0

I have struck in the string preg match in php. From the below string i need to match 'index.php?c_id=' and need to get the value of that string. (Ex:index.php?c_id=161377)

$str = '<h3>Resources</h3>
<p><a href="index.php?ci_id=161377">Announcing Upgraded Firmware for N3680 Decoded 2D Imager</a></p>
<p><a href="https://www.honeywellaidc.com/products/oem-scan-engines/2d-imagers/n3680-series">N3680 Product webpage</a></p>
<p><a href="index.php?ci_id=161376">N3680 Product datasheet</a></p>';
preg_match_all('#index.php?([^\s]+)"#', $str, $matches,PREG_OFFSET_CAPTURE);
print_r($matches[1]);

I need the output: 161377 161376

Thanks & regards Kaif

Kaif Khan
  • 219
  • 6
  • 15
  • Parsing HTML with Regular Expressions..? Well, it's got to be done I suppose: http://stackoverflow.com/questions/1732348/regex-match-open-tags-except-xhtml-self-contained-tags/1732454#1732454 – CD001 May 03 '17 at 13:10
  • Or after calling the `preg_match_all(...)` -> `foreach($matches[1] as $currentMatch){ $mFinalArray[] = explode('=',$currentMatch[0])[1]; }` . If you `print_r($mFinalArray)` you have the numbers you want. – Antonios Tsimourtos May 03 '17 at 13:10
  • 1
    If you're *just* trying to get the id numbers though... `/index\.php\?ci_id=([0-9]+)/` – CD001 May 03 '17 at 13:15
  • try `/(?<=ci_id=)(.*)(?=")/` – Chetan Ameta May 03 '17 at 13:44

3 Answers3

0

In primis using regexes to parse HTML is generally a bad idea. It works here just because you are not trying anything more complex than finding a word, but avoid this tactic in the future, or you will end up trying to do something which cannot be done.

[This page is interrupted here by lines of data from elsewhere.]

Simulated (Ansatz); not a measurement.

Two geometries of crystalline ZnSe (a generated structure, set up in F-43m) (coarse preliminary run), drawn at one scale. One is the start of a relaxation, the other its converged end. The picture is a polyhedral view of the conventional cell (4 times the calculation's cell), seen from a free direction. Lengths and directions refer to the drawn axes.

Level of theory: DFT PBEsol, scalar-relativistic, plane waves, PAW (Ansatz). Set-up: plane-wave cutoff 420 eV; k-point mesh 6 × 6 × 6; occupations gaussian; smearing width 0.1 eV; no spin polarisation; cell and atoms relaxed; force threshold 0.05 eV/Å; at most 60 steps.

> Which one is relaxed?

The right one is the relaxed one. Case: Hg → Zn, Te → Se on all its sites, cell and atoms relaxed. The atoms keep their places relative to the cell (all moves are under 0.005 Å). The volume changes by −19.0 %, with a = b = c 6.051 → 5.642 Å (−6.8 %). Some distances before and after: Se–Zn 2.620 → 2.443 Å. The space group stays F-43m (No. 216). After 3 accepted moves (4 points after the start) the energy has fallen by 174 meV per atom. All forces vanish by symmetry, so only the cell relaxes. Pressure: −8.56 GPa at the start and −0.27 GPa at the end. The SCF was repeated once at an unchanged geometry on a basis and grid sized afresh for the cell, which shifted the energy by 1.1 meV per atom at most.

Beside the warning, you are simply looking in the wrong place. preg_match's documentation says

If matches is provided, then it is filled with the results of search. $matches[0] will contain the text that matched the full pattern, $matches[1] will have the text that matched the first captured parenthesized subpattern, and so on.

So to find all the matches, you'll simply have to look in $matches[0] instead of $matches[1] (or to look in all the positions of $matches from 1 on)

frollo
  • 1,296
  • 1
  • 13
  • 29
0

Thanks you guys, for your support. Based on your comments i found the answer.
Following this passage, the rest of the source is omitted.